Glover, Ian G., Asian Perspectives: the Journal of Archaeology for Asia and the Pacific


I OFFER SOME PERSONAL reflections on the archaeology and prehistory of Burma arising out of my reading of the various papers in this volume and from some thirty years teaching on the (mainly) prehistoric archaeology of Southeast Asia to cohorts of students in London. I feel unequal to the task of writing any substantial account of Burmese archaeology since I have been to Burma on only four occasions, and although I have read almost everything I could find on its early archaeology, I could make little coherent sense from what I have seen and read: too much was missing from the narrative. Documentation on all early sites was sparse and too widely spaced in place and time to relate them to each other.

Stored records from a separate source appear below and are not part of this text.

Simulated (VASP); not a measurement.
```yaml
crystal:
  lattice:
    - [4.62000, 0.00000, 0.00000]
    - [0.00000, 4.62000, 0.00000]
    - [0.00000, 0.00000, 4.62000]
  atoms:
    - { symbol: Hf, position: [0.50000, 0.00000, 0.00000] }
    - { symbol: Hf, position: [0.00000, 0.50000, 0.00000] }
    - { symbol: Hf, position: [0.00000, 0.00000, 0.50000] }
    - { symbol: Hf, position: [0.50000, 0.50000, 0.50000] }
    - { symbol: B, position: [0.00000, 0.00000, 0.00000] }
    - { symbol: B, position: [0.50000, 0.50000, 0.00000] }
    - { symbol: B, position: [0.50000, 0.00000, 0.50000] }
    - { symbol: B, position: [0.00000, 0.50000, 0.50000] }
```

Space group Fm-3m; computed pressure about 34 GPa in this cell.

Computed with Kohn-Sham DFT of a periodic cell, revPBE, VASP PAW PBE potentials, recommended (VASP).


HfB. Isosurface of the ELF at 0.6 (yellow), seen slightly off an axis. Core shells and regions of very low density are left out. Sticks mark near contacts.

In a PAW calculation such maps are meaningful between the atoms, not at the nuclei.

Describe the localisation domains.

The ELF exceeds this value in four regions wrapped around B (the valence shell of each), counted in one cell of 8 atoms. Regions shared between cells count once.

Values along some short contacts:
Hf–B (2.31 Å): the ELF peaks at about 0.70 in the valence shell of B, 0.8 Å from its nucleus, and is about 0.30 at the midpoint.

In 1978 I visited Taungthaman (south of Mandalay) where a few seemingly late prehistoric burials had been dug and briefly reported, but there was no reliable dating, no analysis of the materials, and nothing to relate them to. In early 1999 I was privileged to spend a day at the newly discovered cemetery site at Nyaung-gan described here by Moore and Pauk Pauk. That is the sum of my personal experiences of prehistoric archaeology in Burma. Clearly the country has many significant archaeological sites, some, such as Beikthano (Aung Thaw 1968) had been competently excavated and published. Other reports, such as that on the Padah Lin Caves (Aung Thaw 1971), hinted at a long sequence of occupation from mobile hunter-gatherers to settled Neolithic villagers, although details were lacking and the documentation on the contexts of the finds, on the stratigraphy and chronology, lacked authority. Beyond these quite unrelated sites there was little other than stray finds reported in the Journal of the Burma Research Society, The Archaeological Survey of Burma, and geological reports (see Aung-Thwin, this issue).

I should emphasize that the above and subsequent comments are almost all on prehistoric archaeology and I am far more ignorant than I should be on the archaeology of the historic periods, from Pyu into later times. Of all the great cities of old Burma, I have visited only Pagan, and that only once and more as a tourist than as a scholar. I will thus restrict most of my comments to the prehistory of Burma.

SOME THOUGHTS ON THE DEVELOPMENT OF PREHISTORIC ARCHAEOLOGY IN BURMA

The six articles in this issue of Asian Perspectives make a significant contribution to our knowledge of the archaeology of this country. That this should be so--that only six rather short chapters should be of such significance--tells us quite a lot about the rather backward state of Burmese archaeology.

This has not always been so, because investigation into the early history of humans in Burma started early, as the chapter by Michael Aung-Thwin tells us. In the late nineteenth century there was much pioneering and thoughtful research into the Palaeolithic in Burma by geologists such as Noetling, Cotter, Clegg, Evans, Pascoe, Sanson, Smith, and Stamp, among others, who, although their framework for Quaternary geology can now be seen to be flawed, recognized the tools of early man in ancient geological contexts and brought them to the attention of their colleagues.

In Burma, as in many other Southeast Asian colonial territories, geologists pioneered archaeological research. Later generations should remember with gratitude the work of Wray in Malaya; Mansuy, Colani and Patte, Fromaget, and Saurin in Indochina; and Van Es in Java. In Burma itself this research, which was always marginal to the main interests of the researchers, was continued in the 1930s by T. O. Morris, who should properly be remembered as the "Father of Burmese Archaeology." Morris recognized the significance of the flaked stone tools eroding from the various terraces of the Irrawaddy River and sent some specimens to the British Museum where they were studied by the Keeper of the Prehistoric Department, the redoubtable Reginald Smith. This contribution led to the first piece of sustained archaeological field research by Hallam Movius and Helmut de Terra in the late 1930s, which yielded the first, and still rather lonely monograph on the early prehistory of Burma (de Terra and Movius 1943).